Separated examines the origins, impact, and aftermath of the family separation policy instituted during Donald Trump’s presidency. To execute this extreme measure of immigration border control, as Morris explains, “parents were forced to betray their children.” The film—a coproduction between NBC News Studios, Participant, Fourth Floor, and Moxie Pictures—presents interviews with figures intimately involved with the policy, both those who regret it and those who seemingly do not. It features uncovered emails and documents that detail in startling plainness how such a policy came to be. A 2020 book of the same name by Jacob Soboroff, an NBC News political and national correspondent, helps provide the movie’s backbone.
Morris first tweeted about Soboroff’s book shortly after its publication. Soboroff then reached out to Participant Media’s Diane Weyermann (who died in 2021) in the hopes of connecting with Morris; she suggested calling the director directly, which Soboroff did. “I said, ‘I’m not asking you to make a film, but if I ever did, do you have any advice?’” Soboroff recalls. “Errol said something to the effect of, ‘Would you like to make a film?’ And I said, ‘Yes.’” More specifically, says Morris: “I remember Jacob asking if I knew anybody who might want to turn the book into a movie—and I suggested myself.”

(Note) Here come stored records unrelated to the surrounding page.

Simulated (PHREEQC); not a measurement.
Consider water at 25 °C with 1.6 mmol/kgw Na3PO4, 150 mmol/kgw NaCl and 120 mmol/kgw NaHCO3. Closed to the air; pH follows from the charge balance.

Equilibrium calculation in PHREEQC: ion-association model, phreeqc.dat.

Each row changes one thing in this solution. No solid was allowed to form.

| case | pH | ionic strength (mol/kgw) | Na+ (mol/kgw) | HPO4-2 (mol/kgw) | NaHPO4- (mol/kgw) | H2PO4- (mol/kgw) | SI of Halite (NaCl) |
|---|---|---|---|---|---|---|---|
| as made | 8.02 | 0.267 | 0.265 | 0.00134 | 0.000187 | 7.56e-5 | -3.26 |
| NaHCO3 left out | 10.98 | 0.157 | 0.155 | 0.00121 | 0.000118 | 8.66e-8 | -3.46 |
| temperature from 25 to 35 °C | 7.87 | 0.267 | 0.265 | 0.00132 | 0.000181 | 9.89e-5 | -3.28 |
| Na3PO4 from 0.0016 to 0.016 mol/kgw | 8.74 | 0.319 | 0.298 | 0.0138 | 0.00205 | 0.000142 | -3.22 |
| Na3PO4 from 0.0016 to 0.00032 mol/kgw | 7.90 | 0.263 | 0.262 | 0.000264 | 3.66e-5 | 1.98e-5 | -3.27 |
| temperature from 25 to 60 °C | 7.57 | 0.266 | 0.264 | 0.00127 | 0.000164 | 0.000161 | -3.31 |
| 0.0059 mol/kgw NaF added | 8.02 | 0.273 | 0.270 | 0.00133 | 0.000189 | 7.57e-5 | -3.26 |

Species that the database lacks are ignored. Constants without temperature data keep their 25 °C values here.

The book’s power rests in Soboroff’s reportage. He’d first heard Trump adviser Stephen Miller offhandedly pose family separation as an idea during the 2016 presidential campaign, and barely understood what the idea meant. But as Soboroff investigated the actual action at the border, following Trump’s election victory—images of children in cages, with no clue where their parents were—he attacked the issue with rigor, examining how more than 5,000 migrant families were forcibly separated at the border. “I wrote the book because I didn’t understand how such a horrific policy could be put into place by the United States government, how it was allowed to happen, and how it was executed—I was looking for those answers,” Soboroff says.
Morris comes at the material uniquely. The policy is now somewhat in the rearview mirror, even as its consequences have hardly been resolved, and unfortunately relevant once more as the notion of another Trump administration reviving family separation has clouded the 2024 campaign.
Recent estimates have shown that more than 1,000 children remain separated from their families, even as Trump put an end to the policy well before the end of his term amid immense public pressure. “I felt that the policies were grotesque and that something should be said about them,” Morris says. “The issues that produce these policies remain with us, and the draconian attempts to solve them remain with us as well.”
Morris knows how to get under a subject’s skin. He’s a persistent, impassioned, crafty interviewer, finding the cinematic in the confessional. Yet he’s not always aware when his methods are succeeding. Case in point: His conversations for Separated with Scott Lloyd, who was the director of the Office of Refugee Resettlement while the policy was active. In the movie, they are riveting in their opacity. Lloyd appears utterly unmoved, unable to come to terms with his role in family separation. He admits to Morris that even he was surprised by his hiring. (“His main credential was [that] he was against abortion,” Morris cracks.) Lloyd’s silence, agonizingly captured on camera, is at the core of Separated’s argument.
But in the moment? “When I was doing the interview, I was absolutely convinced it was the worst interview that I had ever done—a truly, truly execrable attempt at interviewing another person,” Morris says. “When it was edited, it turned out to be—I’m not going to say surprisingly good; that’s not quite right. But surprisingly revealing.”
Lloyd is one of several officials identified by Separated who were given responsibility that was not commensurate with their qualifications. There’s a moral indignancy to the movie’s presentation of these staffing choices given their profound impact on actual human lives. “[They] had limited experience, limited abilities, limited concerns,” Morris says. “You like to think of your public figures as having some kind of clue about what they’re doing and about the nature of their responsibilities.” Morris also speaks with ORR employees who, by contrast, candidly express regret and outrage at what they were made to be a part of.
This is vintage Morris, even as the film pulses with a political urgency: “I’m really fascinated by what people are really thinking—what did they think they were doing? Did they have any understanding, or was it an intentional obtusity of the kind of harm that they were doing?”
He comes to some striking conclusions in Separated but inevitably didn’t get as far as he’d hoped. Trump’s head of US Immigration and Customs Enforcement (ICE) during the family-separation policy, Thomas Homan, is considered one of its “founding fathers,” as Soboroff puts it. Morris nearly interviewed him. “We were shooting in the studio, south of Boston, and he made the hour-long trip down to the studio,” Morris says. “He got to the studio, and then declined to be interviewed, which is a new one for me…sitting in a room waiting to be interviewed, and refusing ever to appear in front of the camera.”
While this almost-interview doesn’t make the film, it speaks to Morris’s inquiry. “I hate to go hyperbolic on you, but it’s a study in a certain kind of fascism, and I never know whether people are lying or lying to themselves,” Morris says. An executive producer on the movie, Soboroff concurs, putting the policy in the sobering terms of a reporter who’s spent nearly a decade covering the subject. “This really is one of the most shameful chapters in modern American history.”